Samsung to pay memory-chip workers £310,000 average bonus
A government-mediated profit-sharing deal will award memory-chip workers an average £310,000 bonus, mostly in company stock, after unions approved it to avert a strike.
Samsung will pay memory-chip workers an average £310,000 (about 626 million won) bonus, largely in company stock, after unions approved a government-mediated profit-sharing agreement this month to avert planned strike action. Union reports showed 74% of the 62,616 workers who cast ballots backed the deal.
Under the pact, employees with a base annual salary of roughly 80 million won are set to receive about 626 million won in special payments, most delivered as Samsung stock. The company will allocate 10.5% of operating profits from its semiconductor division to fund the bonuses for memory-chip staff.
The agreement follows strong earnings in Samsung’s semiconductor business amid rising demand for memory chips driven by artificial intelligence workloads and a global shortage of supply. Samsung and SK Hynix together supply the majority of the world’s memory chips.
Negotiations involved several proposals, including one-off payments equal to 50% to 100% of salary while keeping existing caps on bonuses. The final deal preserves a mechanism for special payouts tied to semiconductor operating profit rather than permanently removing bonus caps.
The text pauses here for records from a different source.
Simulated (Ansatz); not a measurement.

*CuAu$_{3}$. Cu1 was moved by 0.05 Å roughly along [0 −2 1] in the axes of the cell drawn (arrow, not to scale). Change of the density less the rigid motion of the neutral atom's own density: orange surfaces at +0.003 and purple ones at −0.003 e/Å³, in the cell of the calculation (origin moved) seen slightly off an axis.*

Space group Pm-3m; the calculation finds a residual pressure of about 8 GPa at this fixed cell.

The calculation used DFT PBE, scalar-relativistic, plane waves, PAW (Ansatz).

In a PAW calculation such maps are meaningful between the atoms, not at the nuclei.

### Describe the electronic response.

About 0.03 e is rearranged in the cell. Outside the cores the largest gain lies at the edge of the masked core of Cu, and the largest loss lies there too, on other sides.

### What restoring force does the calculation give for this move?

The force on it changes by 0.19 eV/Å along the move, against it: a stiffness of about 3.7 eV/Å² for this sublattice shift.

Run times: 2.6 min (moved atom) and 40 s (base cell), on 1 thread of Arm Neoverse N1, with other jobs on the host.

Last year, SK Hynix removed a cap on bonus pay for a decade, allowing larger payouts that attracted some employees from Samsung and contributed to higher union membership at Samsung. Company leaders and union representatives described the agreement as an effort to resolve a long-running labor dispute and prevent industrial action.
Some observers inside Samsung expressed concern the package could create friction between workers in the semiconductor division and employees in other divisions, such as consumer electronics, who will not receive equivalent special bonuses.